Microstructure and MicroScale Performance of Light Alloys

School of Materials

University of Manchester

Chemical and electrochemical processes proceed on the light alloy surfaces exposed to the environment or subjected to treatments commonly used for aerospace, automotive, construction and electronic applications. The result of alloy exposure or treatment can be corrosion, usually localised corrosion. For example, aerospace alloys, predominantly aluminium- and magnesium-based, suffer from various forms of localised degradation upon exposure to service conditions that limit their performance; in the transport industry, although local degradation does not impact upon structural integrity of the vehicles, it can produce unsightly blemishes and surface defects in form of filiform corrosion. The localised activity of the light alloys is frequently associated with alloy microstructure, since it provides regions of microstructural and therefore electrochemical differences. Control of localised electrochemical activity on the alloy surface can be achieved through modification of alloy microstructure, namely the distribution and composition of second phase particles, alloy texture and deformation.
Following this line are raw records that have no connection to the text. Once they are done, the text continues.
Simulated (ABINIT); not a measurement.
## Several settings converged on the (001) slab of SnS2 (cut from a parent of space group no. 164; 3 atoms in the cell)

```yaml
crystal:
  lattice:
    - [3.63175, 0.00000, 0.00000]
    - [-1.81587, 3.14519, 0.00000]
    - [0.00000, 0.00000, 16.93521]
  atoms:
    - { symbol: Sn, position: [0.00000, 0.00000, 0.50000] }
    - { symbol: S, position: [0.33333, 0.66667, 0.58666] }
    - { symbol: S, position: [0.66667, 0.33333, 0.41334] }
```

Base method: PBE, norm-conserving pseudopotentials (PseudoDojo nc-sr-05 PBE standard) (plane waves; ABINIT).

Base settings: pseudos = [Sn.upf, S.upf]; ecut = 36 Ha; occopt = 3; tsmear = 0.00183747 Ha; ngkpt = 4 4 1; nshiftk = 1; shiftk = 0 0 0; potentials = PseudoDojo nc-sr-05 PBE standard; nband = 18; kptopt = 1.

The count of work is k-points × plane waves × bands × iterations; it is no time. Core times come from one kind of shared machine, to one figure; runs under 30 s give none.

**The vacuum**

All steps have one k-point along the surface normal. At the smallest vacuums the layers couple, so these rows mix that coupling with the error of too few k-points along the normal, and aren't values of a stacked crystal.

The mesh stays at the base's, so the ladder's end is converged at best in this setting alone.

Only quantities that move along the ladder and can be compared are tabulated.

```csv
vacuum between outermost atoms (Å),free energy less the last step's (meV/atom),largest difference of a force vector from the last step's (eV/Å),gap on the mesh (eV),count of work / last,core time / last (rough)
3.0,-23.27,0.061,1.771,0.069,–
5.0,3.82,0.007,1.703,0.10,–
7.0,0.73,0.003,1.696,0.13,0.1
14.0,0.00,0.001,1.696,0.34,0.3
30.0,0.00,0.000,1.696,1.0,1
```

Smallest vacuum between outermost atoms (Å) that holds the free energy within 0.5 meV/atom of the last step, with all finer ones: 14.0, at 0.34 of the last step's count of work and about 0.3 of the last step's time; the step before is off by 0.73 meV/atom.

This project, which is part of a collaborative programme with CSIRO in Australia, will focus on developing an understanding of the local electrochemistry on the surface of light alloys of different compositions and key aspects of their thermomechanical processing and joining that result in modification of the alloy microstructure. From the previous, a clear understanding of the key degradation mechanisms will be available that can be used in process control and hence, contribute to improved performance. The research will use a combination of relatively novel local electrochemical methods combined with high resolution analytical microscopy.